Wednesday, December 28, 2011

Book Review: Mentoring in the Library

Title: Mentoring in the Library
Author: Marta K. Lee
Verdict: Don't bother.  Not very useful.

This book wasn't at all what I expected.  Instead of how to's and advice, each chapter contained a brief review of the literature followed by a case study or two from the author's own institution.  There were a few useful tip sections in the book, but not many - maybe 2 or 3.

The use of case studies was excessive, unnecessary, and quite often irrelevant.  I'm sure for some readers, it's nice to see the applications of mentoring in various ways, but mostly it just felt like the author was tooting her own horn.  Readers do not need to know specifically which hours Regent University's newly hired librarian was assigned to the reference desk nor what hours the other librarians work the desk.  It may have been useful to note that they made sure not to schedule the new librarian at times when no one else was around to answer questions, but that much information would have been more than sufficient.  The author also included an appendix for a form used in her library by an intern working on a VHS/old video format project.  This really doesn't need to be in a book about mentoring.  More useful would be a sample application for a mentoring program, followup questions asked of participants, sample emails announcing these programs, etc.

Additionally, the case studies were all from the author's library.  I recognize that that's what she knows, but it was very repetitive.  The chapter about Mentoring for Promotion talks far more about the promotion process at her institution than it does about how one would go about mentoring someone through the promotion process.

In the chapter on other types of mentoring, the author devotes 3 pages (keep in mind, the book is only 99 pages long) to examples of questions posed to listervs and the responses they garnered.  How this is useful is beyond me. 

I also had high hopes for the chapter on electronic mentoring because I find that it holds many challenges.  However, there was almost no useful information in that chapter at all, let alone information on how to make an online mentoring relationship work well.

In the end, it felt like the author was asked to write a book about mentoring because she's a great mentor and has mentored many people.  While that much seems evident, very little useful advice exists in this book despite what the back of the book claims it includes.  For example, it definitely does not cover "How to establish formal and informal mentoring arrangements."  My advice?  Don't read it.  There has to be something better out there.

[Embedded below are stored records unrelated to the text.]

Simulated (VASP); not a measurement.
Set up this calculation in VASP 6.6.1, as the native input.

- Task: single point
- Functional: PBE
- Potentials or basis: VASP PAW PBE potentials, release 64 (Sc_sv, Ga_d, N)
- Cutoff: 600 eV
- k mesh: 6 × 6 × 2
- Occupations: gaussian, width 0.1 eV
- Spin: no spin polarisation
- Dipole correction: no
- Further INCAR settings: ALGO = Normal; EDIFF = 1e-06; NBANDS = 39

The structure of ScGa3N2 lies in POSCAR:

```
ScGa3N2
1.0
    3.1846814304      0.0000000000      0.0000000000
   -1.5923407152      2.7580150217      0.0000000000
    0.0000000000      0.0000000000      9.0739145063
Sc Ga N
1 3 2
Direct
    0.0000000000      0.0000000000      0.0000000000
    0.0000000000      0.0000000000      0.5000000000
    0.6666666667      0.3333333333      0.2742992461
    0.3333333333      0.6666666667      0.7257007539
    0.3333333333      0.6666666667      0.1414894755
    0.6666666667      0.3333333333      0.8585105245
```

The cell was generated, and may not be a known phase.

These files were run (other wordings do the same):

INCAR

Wednesday, December 21, 2011

Librarians in New Orleans

One of the things for which I am very proud of librarians, and for which I can claim zero credit because I had absolutely no involvement (didn't even attend), is the decision to continue with the plan to hold the American Library Association (ALA) National Conference in New Orleans not long after Katrina.

Hurricane Katrina hit in late August 2005.  ALA held its national conference there in June of 2006, bringing 16,964 librarians to the city.  The decision was based on many factors, one of which was the desire to pump money back into an area that desperately needed it.

In the September/October 2011 issue of American Libraries, Molly Raphael writes in The Big Easy Revisited about that conference and about the most recent ALA conference, again held in New Orleans.  At this 2011 conference, many of the people in the city remembered the librarians descending upon the city in 2006 and thanked them for it.

Makes me proud to be a librarian.

Monday, December 12, 2011

Book Review: What They Don't Teach You in Library School

Photo by Barbara Slavin

Title: What They Don't Teach You in Library School
Author: Elisabeth Doucett

I read this book because I recommended it to a few soon-to-be librarians, and I thought I should see what it was all about before recommending it further.  I've been a librarian for 6 years, so I'm not necessarily the audience for this book. However, there were a few chapters that I really liked, and the rest were full of useful information for just about any librarian new to the profession.

My favorite chapters were:

Chapter 4: Making "Librarian" a Brand
For some reason, of all professions, people think it is just so funny to poke fun at librarianship. For example:
Ignorant person: "Do people still use libraries?"  OR "Oh, so you read books all day?"  OR "Isn't everything online?"
Kate (well, what I'd *like* to say): "I'm sorry, what do you do again?  I'd like to poke fun at whatever that is."  
However, that's clearly not a productive way to respond to that kind of question.  This chapter talks about creating an elevator pitch to use whenever someone asks you what you do for a living or makes a comment like one of the above.  With the elevator pitch, you can head off the ignorant comments because part of it is to throw in a brief description of how you spend your time.  For example, my elevator pitch (with the three parts recommended by the author in brackets):
[Job title] I'm a librarian, more specifically a reference librarian at a university, which means [brief overview of what I do] I spend a large part of my time helping students find the information they need, either one-on-one or in a classroom setting.  [What I love about my job] One of the things that's so great about my job is watching the transition from frustration to excitement when working with a student.  Students often try to muddle through on their own for a long time before seeking out a librarian, so they can be quite frustrated at first.  However, as I work with them and make suggestions, I see the connections happening, and they leave not only with the information they need but with the skills to find information in the future as well as a more positive outlook on research in general.
The idea is to fit it into 30 seconds, so the above may be a little long, but it gets the point across.

Chapter 11: Promotional Marketing
The importance of marketing to libraries simply cannot be overstated, but it barely comes up in library school.  The chapter is just a very short overview, but is enough to get you thinking about the topic.

Chapter 12: Thinking Like a Retailer
This was a chapter that I've kind of seen touched on in a few places but never quite so straightforward and succinct as this.  There are things about retail that are very intentional that we don't really think about - when you walk into a grocery store, you enter first into the fruit and veggies section.  This is a very visually appealing - neat and tidy stacks of shiny apples, sections of bright green lettuce, etc.  Also, in a grocery store, the end of the aisle displays are for things the store really wants people to buy - that's real estate that sees higher product turnover.  Bookstores are always so neat and orderly as well.  So now I'm rethinking the location of our current displays, the idea of adding a few more, and also trying to create a sense of ownership of the library among our student workers so that they'll straighten more often as they wander around the building. 

All in all, a good read. The short chapters give brief overviews of each topic with suggestions for further reading at the end so if you want to pursue them further, you can.